The complaint was filed with the Justice Department last month on behalf of Nickie Lum Davis, a Hawaii- and California-based businesswoman. The submission alleges that Public Integrity Section Principal Deputy Chief John Keller acted unethically by negotiating a plea deal for her last year with Davis’ attorney at the time, Abbe Lowell, while Keller was investigating Lowell in a separate inquiry into what a judge called a “bribery for pardon” probe.

“At no point in time did Mr. Keller alert Ms. Davis that he was investigating Mr. Lowell, nor did Ms. Davis even become aware until much later that Mr. Lowell knew of Mr. Keller’s investigation while simultaneously negotiating the plea on her behalf with Mr. Keller,” Davis’ new attorney, James Bryant, wrote in the complaint filed with the Justice Department’s Office of Professional Responsibility and obtained by POLITICO.

The allegations in the complaint raise questions about whether Davis understood important aspects of her predicament in August 2020 when she pleaded guilty in a Hawaii federal court to aiding and abetting violations of the Foreign Agents Registration Act by failing to publicly disclose a campaign to persuade the Trump administration to end a probe into the looting of a massive Malaysian investment fund, 1MDB.

The unregistered lobbying effort also involved Elliott Broidy, a former Republican National Committee deputy finance chair, who pleaded guilty to a similar charge two months later. But Broidy scored a pardon from his longtime friend President Donald Trump just before Trump left office in January.

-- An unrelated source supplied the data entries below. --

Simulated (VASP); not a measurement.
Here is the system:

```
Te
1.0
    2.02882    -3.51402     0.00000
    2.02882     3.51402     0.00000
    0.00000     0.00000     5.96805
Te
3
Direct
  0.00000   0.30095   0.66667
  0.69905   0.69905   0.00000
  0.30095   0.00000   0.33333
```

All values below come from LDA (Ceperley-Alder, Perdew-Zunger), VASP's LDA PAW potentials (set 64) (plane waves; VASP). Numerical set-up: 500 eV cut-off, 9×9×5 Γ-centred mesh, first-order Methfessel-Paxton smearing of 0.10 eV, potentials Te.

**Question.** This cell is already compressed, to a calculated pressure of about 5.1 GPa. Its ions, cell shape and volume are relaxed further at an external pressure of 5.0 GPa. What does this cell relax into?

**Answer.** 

Davis hired a lobbying firm to seek a pardon, but no clemency grant for her was forthcoming. She is currently set to be sentenced in April, but that could be impacted by the new complaint, which asserts that her guilty plea was “coerced.”

Complaints filed with Justice’s Office of Professional Responsibility, which oversees the conduct of department attorneys, often take months or years to resolve. But the more immediate question is whether U.S. District Court Judge Leslie Kobayashi, an appointee of former President Barack Obama based in Honolulu, proceeds with the sentencing of Davis despite claims in the new complaint that a key aspect of her admissions at the August 2020 hearing was false.

During that plea hearing, held by video conference, Davis said she pressed on with the lobbying work even after concluding that she was obligated to register under the Foreign Agents Registration Act.

“As the work continued on, I realized that the contacts being made required registration under FARA, but I deliberately avoided taking the steps necessary that might confirm what I had suspected, that registration was required,” the businesswoman told Kobayashi.

However, the new complaint says Davis wasn’t actually aware of the obligation to register and had some indication that it wasn’t required because others involved with greater experience had also not registered.

“Mr. Keller coerced Ms. Davis into making a false admission,” the complaint says. “Nowhere in the thousands of pages of communications is there any evidence that Ms. Davis even *suspected* that she had an obligation to register under FARA, let alone that she believed Mr. Broidy thought that he needed to register.”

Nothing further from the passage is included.